Checkboard matrix, brand new or old?

Ok so what I found was a square matrix of order $n×n$ where $n$ follows $2m+1$ and $m$ is a natural number

the pattern these matrices follow is as follows:

for a $3×3$ matrix: $$ A = \left( \begin{array}{ccc} b & a & c \\ a & a+b+c & a \\ c & a & b \end{array} \right)$$ and the cool thing is that $$ A^x = \left( \begin{array}{ccc} q & p & r \\ p & p+q+r & p \\ r & p & q \end{array} \right)$$ where $ x $ is any natural number

Now for $5×5$ it goes like $$ A = \left( \begin{array}{ccc} b & b & a & c & c\\ b & b & a & c & c\\ a & a & 2b+a+2c & a & a\\ c & c & a & b & b\\ c & c & a & b & b\end{array} \right)$$ and again $$ A^x = \left( \begin{array}{ccc} q & q & p & r & r\\ q & q & p & r & r\\ p & p & 2q+p+2r & p & p\\ r & r & p & q & q\\ r & r & p & q & q\end{array} \right)$$

Once more for a $7×7$ matrix we have $$ A = \left( \begin{array}{ccc} b & b & b & a & c & c & c\\ b & b & b & a & c & c & c\\ b & b & b & a & c & c & c\\ a & a & a & 3b+a+3c & a & a & a\\ c & c & c & a & b & b & b\\ c & c & c & a & b & b & b\\ c & c & c & a & b & b & b\\ \end{array} \right)$$ and then $$ A^x = \left( \begin{array}{ccc} q & q & q & p & r & r & r\\ q & q & q & p & r & r & r\\ q & q & q & p & r & r & r\\ p & p & p & 3q+p+3r & p & p & p\\ r & r & r & p & q & q & q\\ r & r & r & p & q & q & q\\ r & r & r & p & q & q & q\\ \end{array} \right)$$

and so on and so forth, I didn't find whether this has already been observed and neither a name for this so I am calling this checkboard matrix, because it looks like that.

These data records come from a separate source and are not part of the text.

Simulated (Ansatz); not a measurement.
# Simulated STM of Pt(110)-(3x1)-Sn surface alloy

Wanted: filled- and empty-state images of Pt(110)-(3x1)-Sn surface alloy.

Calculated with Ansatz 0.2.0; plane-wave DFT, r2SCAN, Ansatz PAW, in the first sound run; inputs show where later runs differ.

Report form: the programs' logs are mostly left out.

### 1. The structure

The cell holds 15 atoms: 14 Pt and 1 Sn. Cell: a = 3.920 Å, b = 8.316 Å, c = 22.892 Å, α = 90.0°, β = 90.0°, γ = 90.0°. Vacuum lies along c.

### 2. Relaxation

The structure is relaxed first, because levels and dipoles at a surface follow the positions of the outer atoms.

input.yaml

I just have one question, has this been found already, if yes please give details.

Addendum: Thanks to Robert Israel for pointing out the error, I have made some changes, please check into it. The pattern for the middle element is $ m (b+c)+a $


Solution 1:

For what it's worth, the set of matrices of this form form a subgroup of the additive group of the matrix ring. As Robert points out, they also form a subring for $n=3$, which is interesting.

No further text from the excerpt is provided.